The Slavic DH Working Group at our research university is the only one of its kind in the United States. Established in 2017 through the joint effort of faculty, graduate students, librarians and DH staff, the Slavic DH Working Group is a community of scholars at all levels, from various disciplines, and engaged in a variety of professional fields. Promoting the exploration of digital humanities in Slavic, East European and Eurasian Studies, the group meets monthly during the academic year for events, trainings, and mentorship . In this presentation, we will discuss our collaboration with a research institute in Germany whose focus is Eastern European history. In the summer of 2018, we took eight members of the Slavic DH Working Group - including two graduate students and two undergraduates - to Germany for a 5-day DH workshop called “Digital Mapping Eastern Europe.” Besides our US group, the workshop brought in early-career scholars from Germany, Hungary, Poland, Czech Republic, Ukraine, Belarus, Russia and Israel. We will discuss how the format of the workshop allowed the graduate students to make significant strides in their dissertation work. The workshop was a unique opportunity for what Geoffrey Rockwell and Stefan Sinclair call “acculturation” (Rockwell and Sinclair, 2012) - not just academic professionalization, but broader exposure to the culture of a field that includes different types of jobs, and in various national and international contexts. We will also discuss the opportunities this experience afforded the undergraduate participants, and the kind of both collaborative and independent work that the workshop generated. By contrast to the more conventional contexts in which undergraduates learn DH - either in the classroom setting or as paid laborers on faculty-led DH projects - participation in the international exchange allowed students to become involved in the community as scholars in their own right.
We will suggest that international collaborations in DH are particularly beneficial for smaller fields like Slavic where use of digital methods are relatively new, and where formal and fruitful international exchange by groups of scholars can difficult to sustain. Bringing DH into the graduate and undergraduate Slavic Studies experience exposes students to new scholarly approaches while animating Russian and East European cultural heritage and collections for young scholars.

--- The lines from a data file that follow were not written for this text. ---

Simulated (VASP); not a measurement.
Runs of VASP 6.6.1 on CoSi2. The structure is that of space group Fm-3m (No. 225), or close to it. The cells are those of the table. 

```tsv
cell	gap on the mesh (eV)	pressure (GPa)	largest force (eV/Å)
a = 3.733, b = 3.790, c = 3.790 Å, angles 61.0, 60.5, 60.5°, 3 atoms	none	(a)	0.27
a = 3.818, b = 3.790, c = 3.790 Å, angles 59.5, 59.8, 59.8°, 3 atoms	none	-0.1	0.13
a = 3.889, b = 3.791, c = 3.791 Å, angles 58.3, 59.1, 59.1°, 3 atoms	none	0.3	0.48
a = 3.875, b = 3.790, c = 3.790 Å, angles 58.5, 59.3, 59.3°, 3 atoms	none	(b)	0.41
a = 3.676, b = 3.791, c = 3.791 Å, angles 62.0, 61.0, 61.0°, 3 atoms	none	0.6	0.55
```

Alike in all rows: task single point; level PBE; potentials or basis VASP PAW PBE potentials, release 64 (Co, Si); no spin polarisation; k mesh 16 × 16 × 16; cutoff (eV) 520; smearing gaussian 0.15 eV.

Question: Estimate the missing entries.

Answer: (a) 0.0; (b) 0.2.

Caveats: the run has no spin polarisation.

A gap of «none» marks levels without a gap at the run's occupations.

Conversational Versus Co-occurrence Models in Networking the Russian Novel

The Russian novel has been traditionally regarded as the novel of ideas, in which the conflicting views on the national identity and Russia’s relationship with the “other” are presented in the dramatized narrative. Especially after Mikhail Bakhitn’s pioneering ideas of dialogism and polyphony of Fyodor Dostoevsky’s novels, it became common to view the novel as a balanced dramatization of conflicts among polar opposites. In my ongoing research project on the network novel in the late imperial Russian culture, I approach Tolstoy’s and Dostoevsky’s novels as models of an emerging liberal society. These narratives are not merely depictions of individual experiences manifested in text, but also represent complex societies whose imaginary social forms can be quantified and analyzed.
In British and American nineteenth-century novels, a shift occurred between the novel of domesticity and the network novel which exaggerated contrast within texts to expose the search for a resolution in the world outside. This study aims to examine a corpus of Russian novels to see whether they have the same clear dichotomy between a nuclear family type and a social panorama type.
This study takes the approach of comparing the conversational and with co-occurrence methods for collecting data from the novels. The conversational method is based on the participation of the characters in a “speech act,” defined as a continuous span of narrative time featuring a set of characters co-located in space and time, where they take turns speaking, are mutually aware of each other, and each character’s speech is intended for the other to hear. The co-occurrence method uses the automatic extraction of interactions based on the appearance of two characters in one sentence or short paragraph. This study compares networks created in Gephi using each method and argues that the co-occurrence of the characters in one scene does not yield significantly different results compared to measuring associations via speech acts. The relative simplicity of identifying speech acts, versus identifying all instances of speaking and non-speaking characters’ co-location in space and time, makes an approach based on speech acts even more attractive.
Examining the effectiveness of different methods for generating networks from novels has implications for technical developments that can further research in Russian literature. If speech act-based networks reliably capture the nodes and edges of the Russian realist novels, that presents an opportunity to develop algorithms that can identify speech acts with a reasonable degree of accuracy. This, in turn, has implications for corpus development, and ensuring that those corpora are formatted in machine-readable ways (e.g. encoded in UTF-8 and available as plain text files, rather than in proprietary formats). This talk will reflect on experiences, challenges, and successes in sharing corpora and tools with an international group of colleagues who use similar digital approaches in their research on Russian literature.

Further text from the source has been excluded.